From Media Matters:
It is difficult to understand how so many errors could be crammed into
one simple chart, merely by accident. It is even harder to
understand how the artist could end up with a straight line, after
incorporating numerous errors, unless it was an done with the intention
of being misleading.
First, (problem #1) the Y-axis does not start at zero. That is a
common error. Sometimes it is done innocently, and a notice is
posted. For example, “Y-axis does not start at zero, to better
show the change,” or something like that. OK. That’s minor.

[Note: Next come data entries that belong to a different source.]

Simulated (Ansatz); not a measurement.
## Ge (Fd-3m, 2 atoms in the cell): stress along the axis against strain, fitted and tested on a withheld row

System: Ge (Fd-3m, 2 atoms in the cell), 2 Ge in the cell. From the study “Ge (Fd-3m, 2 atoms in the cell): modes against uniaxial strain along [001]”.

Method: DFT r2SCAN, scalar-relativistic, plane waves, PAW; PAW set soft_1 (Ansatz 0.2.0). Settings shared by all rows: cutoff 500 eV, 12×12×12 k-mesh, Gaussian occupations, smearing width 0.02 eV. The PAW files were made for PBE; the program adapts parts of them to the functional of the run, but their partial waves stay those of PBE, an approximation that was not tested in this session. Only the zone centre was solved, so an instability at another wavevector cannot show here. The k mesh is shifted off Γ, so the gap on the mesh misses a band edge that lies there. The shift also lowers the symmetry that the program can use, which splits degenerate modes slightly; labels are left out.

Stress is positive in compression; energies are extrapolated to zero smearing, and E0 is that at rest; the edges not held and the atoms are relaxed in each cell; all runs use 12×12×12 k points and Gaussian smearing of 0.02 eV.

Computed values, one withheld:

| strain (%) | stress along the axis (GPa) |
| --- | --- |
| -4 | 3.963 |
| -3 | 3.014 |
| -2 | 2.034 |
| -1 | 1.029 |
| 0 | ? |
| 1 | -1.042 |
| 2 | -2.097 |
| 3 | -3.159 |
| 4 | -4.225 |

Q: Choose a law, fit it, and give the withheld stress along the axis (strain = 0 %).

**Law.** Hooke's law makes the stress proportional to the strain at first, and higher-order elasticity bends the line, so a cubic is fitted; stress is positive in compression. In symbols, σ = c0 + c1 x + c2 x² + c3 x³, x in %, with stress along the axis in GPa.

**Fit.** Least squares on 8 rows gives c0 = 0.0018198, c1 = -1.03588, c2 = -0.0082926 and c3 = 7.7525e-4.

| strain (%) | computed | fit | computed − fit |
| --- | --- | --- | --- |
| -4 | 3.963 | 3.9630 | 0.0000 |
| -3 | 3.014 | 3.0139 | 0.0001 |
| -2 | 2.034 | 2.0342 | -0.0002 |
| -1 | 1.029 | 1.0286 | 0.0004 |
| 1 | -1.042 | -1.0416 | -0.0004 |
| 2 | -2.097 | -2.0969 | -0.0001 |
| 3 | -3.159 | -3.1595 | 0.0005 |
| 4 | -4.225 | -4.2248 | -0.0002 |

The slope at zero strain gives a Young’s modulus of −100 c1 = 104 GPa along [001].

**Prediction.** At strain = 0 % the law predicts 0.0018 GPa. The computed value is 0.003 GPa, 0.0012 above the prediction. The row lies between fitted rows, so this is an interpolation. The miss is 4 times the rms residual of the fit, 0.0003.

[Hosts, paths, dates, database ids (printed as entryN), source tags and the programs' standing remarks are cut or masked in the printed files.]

The Fed does the same thing.
Notice, though, that the title says “Job loss by quarter.” But
(#2) the X-axis does not show quarters. The X-axis also is not
linear (#3). December 2007 to September 2008 is 9 months (3
quarters), while March 2009 to June 2010 is 15 months (5
The biggest problem, though, (#4) is that the numbers on the line do
not indicate job losses per quarter, or per any
As Media Matters points out, we clearly did not
loose 15 million jobs in any one quarter. Rather, those number
appear to represent the total number of unemployed persons in the USA
that are imputed from the BLS survey data. These are total
numbers, not losses per quarter.
This motivation for this whole thing is difficult to understand.
Yes, the job
situation is dreadful. Nobody needs to make stuff up, in order to
make that point. The simple truth is sufficient.
Yes, the rate of job loss has declined. There may even be some
net job creation going on. But even the most optimistic numbers
still show that job creation is lagging population growth. We
know this. We know it is really, really bad. We do not need
deliberately misleading graphs to establish this.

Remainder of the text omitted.